If the security option is enabled, the path must be a valid one. If the security function is disabled, the configuration item is not parsed.
bio.net.tls.server.key.path
Path to the certificate private key file on the server.
/path/server/serverkey.pem
The default value is only an example.
If the security option is enabled, the path must be a valid one. If the security function is disabled, the configuration item is not parsed.
bio.net.tls.server.key.pass.pathPosix
Path to the private key password of the working certificate.

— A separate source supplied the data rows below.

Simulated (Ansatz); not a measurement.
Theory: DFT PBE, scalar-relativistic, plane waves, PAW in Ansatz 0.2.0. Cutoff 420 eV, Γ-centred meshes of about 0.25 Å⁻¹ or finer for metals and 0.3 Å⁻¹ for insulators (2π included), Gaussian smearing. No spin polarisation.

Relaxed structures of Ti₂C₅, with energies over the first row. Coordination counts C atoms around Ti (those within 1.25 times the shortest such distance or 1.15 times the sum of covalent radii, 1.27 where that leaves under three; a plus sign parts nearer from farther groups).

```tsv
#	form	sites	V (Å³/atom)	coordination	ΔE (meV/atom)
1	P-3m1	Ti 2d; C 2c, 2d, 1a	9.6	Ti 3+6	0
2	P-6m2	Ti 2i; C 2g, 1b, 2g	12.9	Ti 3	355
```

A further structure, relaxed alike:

/path/server/server.keypass
The default value is only an example.
If the security option is enabled, the path must be a valid one. If the security function is disabled, the configuration item is not parsed.
bio.net.hesc.server.tls.kfs.master.path
Path to the root key generated when encrypting the private key of the working certificate.
/path/server/master/kfsa
The default value is only an example.
If the security option is enabled, the path must be a valid one. If the security function is disabled, the configuration item is not parsed.
bio.net.hesc.server.tls.kfs.pass.standby.path
Path to the standby root key generated when encrypting the private key of the working certificate.
/path/server/standby/kfs
The default value is only an example.
If the security option is enabled, the path must be a valid one. If the security function is disabled, the configuration item is not parsed.
Cache
bio.cache.qos.enable
Flow control option.
true
- false
- true
Enabling this option impairs the extreme performance. You are advised to disable this option in performance test cases.
bio.data.crc.enable
Data integrity verification option.
false
- false
- true
Enabling this option increases the data read and write latencies. You are advised to enable this option in fault locating scenarios.
bio.segment.size_in_mb
Cache resource granularity.
4
1 to 16
Unit: MB.
bio.mem.size_in_gb
Memory capacity used as cache resources.
50
0 to 512
- The value cannot exceed the system memory size.
- Unit: GB.
- The value 0 indicates that the node does not provide caching.
bio.disk.path
List of drives used as cache resources.
/dev/sdxx:/dev/sdyy
-
Separate them using colons (:) if there are multiple drive paths. The current version supports a maximum of four drives.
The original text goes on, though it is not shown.